After three years of intense fighting and little gain on either side, the Korean War whimpered out in a tenuous 1953 ceasefire.Both sides agreed enough was enough and returned home to lick its wounds and moved on into the promising armistice that divided the county into North and South in 1954. The thing about a ceasefire is that it’s usually temporary, with fighting either resuming or officially concluding upon the signing of a peace treaty — neither of those things happened following the Korean War — yet, anyway.
It has long seemed that the U.S. and South Korea were lingering more on the side of peace, with the North more firmly entrenched in their warring past, but the most recent allied war games, just south of the countries shared border, may knock that theory back a bit.

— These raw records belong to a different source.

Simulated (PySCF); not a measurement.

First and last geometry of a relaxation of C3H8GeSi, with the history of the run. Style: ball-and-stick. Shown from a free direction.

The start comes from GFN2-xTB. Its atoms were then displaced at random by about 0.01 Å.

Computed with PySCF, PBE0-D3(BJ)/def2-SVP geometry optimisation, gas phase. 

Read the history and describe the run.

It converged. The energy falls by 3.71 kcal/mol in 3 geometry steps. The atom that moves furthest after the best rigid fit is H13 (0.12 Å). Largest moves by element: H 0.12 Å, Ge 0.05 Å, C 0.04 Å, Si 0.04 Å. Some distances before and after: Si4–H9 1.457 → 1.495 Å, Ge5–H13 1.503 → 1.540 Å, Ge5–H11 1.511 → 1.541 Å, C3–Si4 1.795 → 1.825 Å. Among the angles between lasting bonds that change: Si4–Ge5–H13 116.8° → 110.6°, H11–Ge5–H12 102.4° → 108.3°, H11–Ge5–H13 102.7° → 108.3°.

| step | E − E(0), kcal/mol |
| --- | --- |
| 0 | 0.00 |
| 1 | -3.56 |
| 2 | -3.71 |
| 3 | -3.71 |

Ahn Young-Joon and Sam Kim from the AP report that these drills fell on Monday’s anniversary of the end of the Korean conflict, that technically leaves both sides still at war, with a large North Korean flag as part of some intense live fire practice.
Wargames are not uncommon, but using the nationalistic symbol of the North as the focus of destruction is — and will no doubt be viewed with concern by the North.
Ahn and Kim point out that no direct hits were scored on the flag itself but, which may help mitigate and immediate Northern response, along with a staggering economy that won’t really support a full on military response, but it will likely increase threats and provocations.
South Korean forces said only that the flag was meant to mark enemy territory while the North’s state media called the move a “precursor to an invasion” and that even a skirmish may lead to “full scale regional nuclear war.”
Without the money or means to fight a large scale conventional battle, there doesn’t seem to be much reason why the North wouldn’t bring out the most powerful weapon in its arsenal should it feel attacked.